(Courtesy of the Hirshhorn)

Polke. Richter. Baselitz. These are well-known names in the art world. In casual circles, especially in Europe, Markus Lüpertz would be included in that group. But here in the United States? Phillips Collection Director Dorothy Kosinski says not so much. A new exhibit she curated is trying to change that, in conjunction with a sister exhibit across town at the Hirshhorn Museum and Sculpture Garden.

In their first formal collaboration, the Phillips and the Hirshhorn are both displaying exhibits of the artist’s work. Together, Markus Lüpertz and Markus Lüpertz: Threads of History give the unfamiliar a crash course into Lüpertz’s career.

“Between the two, you really get a sense of just how heroically forceful and courageous his paintings are,” Kosinski says.

While the Phillips presents 50 years of work in about as many paintings, the Hirshhorn focuses on a shorter timespan during the artist’s formative years. Undoubtedly, Lüpertz was aiming to make a big impact on the art world. He did so in a literal sense, creating massive works like the 40-foot-tall Westwall [Siegfried Line] (1968), which is being shown in the U.S. for the first time.

A major highlight of the Hirshhorn exhibit, Westwall serves as a pivot point in Lüpertz’s career, Hirshhorn senior curator Evelyn C. Hankins says. Before, he could focus on art for art’s sake. But in creating this colossal tribute to a site so directly tied to war, Lüpertz entered a new stage.

Westwall; when hung in conversation with his other paintings, points to an engagement with history and culture that you haven’t seen in his work up to that point,” Hankins says.

And that, she adds, feeds into a broader conversation about the social responsibilities of artists.

“I think the questions that he was asking in the 1960s and 1970s still have relevance today,” she says. “What do you paint? What does an artist paint? Is an artist responsible to art, to creativity, or is there a cultural and social responsibility there?”

The two exhibits mark the first in-depth U.S. survey of Lüpertz’s work, and give American audiences an apparently much-needed introduction to the German artist.

“He’s one of the most important painters active in Europe today and he is super well known all across the European continent with works in all the major museums and private collections,” Kosinski says, adding that American audiences are less familiar with Lüpertz than they are with some of his compatriots. That may be due, in part, to the fact that he doesn’t just create variations on a visual theme or exclusively paint, though both the Phillips and Hirshhorn exhibits stick to this medium of his work.

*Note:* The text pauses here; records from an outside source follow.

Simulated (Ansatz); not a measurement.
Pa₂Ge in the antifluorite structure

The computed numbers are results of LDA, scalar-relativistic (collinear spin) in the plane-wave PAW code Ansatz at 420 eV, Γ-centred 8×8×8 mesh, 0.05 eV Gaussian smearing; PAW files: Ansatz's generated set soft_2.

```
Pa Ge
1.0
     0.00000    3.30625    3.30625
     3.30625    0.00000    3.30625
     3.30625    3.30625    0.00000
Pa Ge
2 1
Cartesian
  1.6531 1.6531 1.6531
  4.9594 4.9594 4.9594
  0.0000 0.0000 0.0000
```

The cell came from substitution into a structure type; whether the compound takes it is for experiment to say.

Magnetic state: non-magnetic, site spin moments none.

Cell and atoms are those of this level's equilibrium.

Other artists have a calling card. Campbell’s soup can? That’s gotta be Warhol. Does a subject’s face look like a brightly colored, asymmetrical stained glass window? Picasso. Lots of stick figures and symbols? It’s probably by Penck, one of Lüpertz’s contemporaries.

Lüpertz mixes it up, making it hard to pick the work out as his.

“One reason why his work may have been relatively more neglected here is that he refuses to adhere to a consistent style,” Kosinski says. “He moves from one thing to another. He casts aside normal categories of figurative painting, abstract painting. He blurs the line and kind of intentionally wants to fill us with a sort of irritation or consternation.”

American audiences just might not “get” Lüpertz.

“I also think that, for him, the mission of a painter is almost sacred. He takes it so seriously,” Kosinki says. “For 50-something years, he paints with such conviction and seriousness of purpose and beauty and painterly authority that I think is deeply rooted in a European, especially Germanic tradition of art history. Maybe the American public is less versed in that and might need some coaxing to understand where he’s coming from.”

If visitors come seeking a better understanding of Lüpertz, they’ll get it here. Hankins says one of the most successful aspects of the collaboration is how well it introduces visitors to the artist. “Not only do you get two viewpoints, and different scales of work being shown, but you also get a different sense of Markus Lüpertz himself.”

Kosinski worked closely with Lüpertz to mount the Phillips retrospective, which spans the entirety of his career. She says the decision to exclude his sculpture and works on paper points to the artist’s interest in presenting himself as a “master painter.”

“This is his goal with his entire artistic practice is to present the most heroic, extraordinary, forceful paintings he possibly can achieve,” she says. “With the two exhibits, which are such different but complementary experiences, I think he achieves that.”

Markus Lüpertz is on display at the Phillips through September 3. Markus Lüpertz: Threads of History will close September 10.